Anchored by the venerable old Indianapolis 500, Indy car racing as we know it today took shape in the 1980s.
After a brief power struggle and a short reconciliation under the Championship Racing League (CRL) banner in 1980, Championship Auto Racing Teams (CART) had emerged as the sanctioning body of the PPG Indy Car World Series. However, while it counted as a points-paying round of the CART championship, the Indianapolis 500 continued to be sanctioned by the United States Auto Club (USAC). This seemingly minor point would take on great significance in the 1990s.
By the end of the '80s, American participation on the car building side was virtually non-existent. Teams purchased chassis from English manufacturers March or Lola and equipped them with off-the-shelf racing engines designed and built in England by Cosworth Engineering and Ilmor Engineering. Much of the technology was pioneered in Formula One cars and adapted for the comparatively mass production numbers needed to supply the Indy car field.
Like the cars, the race venues developed more of an international flavor. In 1980, nine of 12 Indy car races were staged on oval tracks; in 1989, nine of 15 events were run on road or street courses, along with only six ovals. Many of the participating teams came from road-racing backgrounds, including a large influx from the SCCA Can-Am championship when that series folded in the mid-80s.
So too came an international wave of drivers, led by Italian Teo Fabi, who as a rookie claimed pole position for the 1983 Indianapolis 500.
The most notable import was Emerson Fittipaldi; the 1972 and '74 Formula One World Champion embarked on a second career in America in the 1980s that was capped by victory in the 1989 Indianapolis 500 and the series championship.
If the convergence of Formula One and Indy car racing can be traced to when Lotus sparked the rear-engine revolution in 1963, the Cosworth DFX engine played a similarly important role.
Former Indianapolis 500 winner Parnelli Jones became a successful team owner, fielding a three-car USAC "Superteam" in the early '70s consisting of Mario Andretti, Al Unser and Joe Leonard. Vel's Parnelli Jones Racing built a Formula One car in California and fielded it with Andretti driving from late 1974 to early 1976, when costs drove the team out of F1.
However, VPJ came up with the idea of modifying a 3.0-liter Ford-Cosworth DFV engine for Indy car racing. They cut the capacity to 2.65 liters, added a turbocharger and installed it in a modified Parnelli F1 car.

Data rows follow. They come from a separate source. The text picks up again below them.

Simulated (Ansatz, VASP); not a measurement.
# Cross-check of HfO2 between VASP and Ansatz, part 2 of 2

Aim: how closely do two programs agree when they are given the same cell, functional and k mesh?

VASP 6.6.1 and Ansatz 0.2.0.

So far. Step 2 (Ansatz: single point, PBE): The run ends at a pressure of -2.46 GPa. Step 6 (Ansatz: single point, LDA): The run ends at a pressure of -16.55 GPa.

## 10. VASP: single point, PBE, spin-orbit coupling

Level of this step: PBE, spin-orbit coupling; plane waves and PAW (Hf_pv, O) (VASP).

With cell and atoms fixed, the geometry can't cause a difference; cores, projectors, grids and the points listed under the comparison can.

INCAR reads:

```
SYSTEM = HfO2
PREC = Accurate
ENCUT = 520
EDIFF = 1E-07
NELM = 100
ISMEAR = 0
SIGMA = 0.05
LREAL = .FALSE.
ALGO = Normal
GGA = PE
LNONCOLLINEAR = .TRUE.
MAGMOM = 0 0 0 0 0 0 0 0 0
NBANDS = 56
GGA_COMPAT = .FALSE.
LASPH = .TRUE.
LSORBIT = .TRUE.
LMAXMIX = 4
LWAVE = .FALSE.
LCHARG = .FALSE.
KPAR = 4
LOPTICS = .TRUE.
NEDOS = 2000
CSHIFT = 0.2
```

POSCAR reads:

Al Unser won three races in 1976 in the Parnelli VPJ6B-Cosworth; for 1977, McLaren modified an M23 F1 chassis for a DFX installation and was very successful with its M24 in USAC Racing. A year later, Penske Racing turned its PC4-DFV F1 contender into the PC6-Cosworth, winning many races in 1978 and '79. After a 60-year run, the Offenhauser four-cylinder was finally obsolete. By 1981, Cosworth powered 30 of 33 cars in the Indianapolis 500 field.
On the chassis side, March enjoyed similar dominance in the early 1980s, peaking with 30 of 33 cars in the 1984 race, including winner Rick Mears.
March cars won every year at Indy from 1983-87, but competition returned in the latter half of the decade, with Lola claiming the lion's share of the chassis market by 1988. Penske Cars, based in Poole, England, won at Indianapolis in 1981 before a dry spell in the mid-80s, but bounced back to claim Indy 500 victories in 1988 and '89.
The Cosworth DFX was finally vanquished as well. A pair of former Cosworth engineers named Mario Illien and Paul Morgan teamed up to form Ilmor Engineering.
They formed a partnership with Roger Penske and General Motors that resulted in a Chevrolet-badged Ilmor engine for Indy car competition that debuted in 1986. Penske Racing did the development work on the new engine but it was made available to other competitors in 1987.
Mario Andretti dominated the '87 Indianapolis 500, but his bad luck returned; by backing off to save his equipment, Andretti put the engine into a vibration zone that eventually caused a valve spring to fail with 20 laps remaining.
That wasn't Mario's only Indy disappointment in the '80s. He was at the center of the disputed 1981 race -- in fact, after finishing second to Bobby Unser, he was declared the victor when the Official Results were posted the next morning because Unser was judged guilty of passing a line of cars under caution.
But 138 days later, on Oct. 9, the decision was reversed in Unser's favor by a three-man USAC appeal board and the driver was fined $40,000.
In 1985, Andretti's heartbreak came on the track. He was leading at the 120-lap mark of the 500 when Danny Sullivan spun while trying to pass in Turn 1. Sullivan kept his car off the wall, pitted for tires during the yellow flag he caused, then executed a clean pass on Andretti 20 laps later and drove away for the win.
Sullivan's famous "Spin and Win" marked the last time that Indy cars appeared on the cover of Sports Illustrated magazine.
There were other classic stories made at the Indianapolis 500 in the 1980s. Al Unser started May 1987 on the sidelines, but he ended the month as the second four-time winner of the Indianapolis 500, having driven to victory in a backup entry that had been serving as a show car in a Pennsylvania hotel lobby.
Mears and Gordon Johncock waged the closest finish in the history of the race in 1982, with Johncock prevailing over Mears' obviously faster car by 0.16 second. The Penske team made a rare mistake, giving Mears a full load of fuel with 17 laps to go instead of performing a timed stop-and-go. Mears made up an 11-second deficit but couldn't get past Johncock's Wildcat-Cosworth, which remains the last American chassis to win the Indianapolis 500.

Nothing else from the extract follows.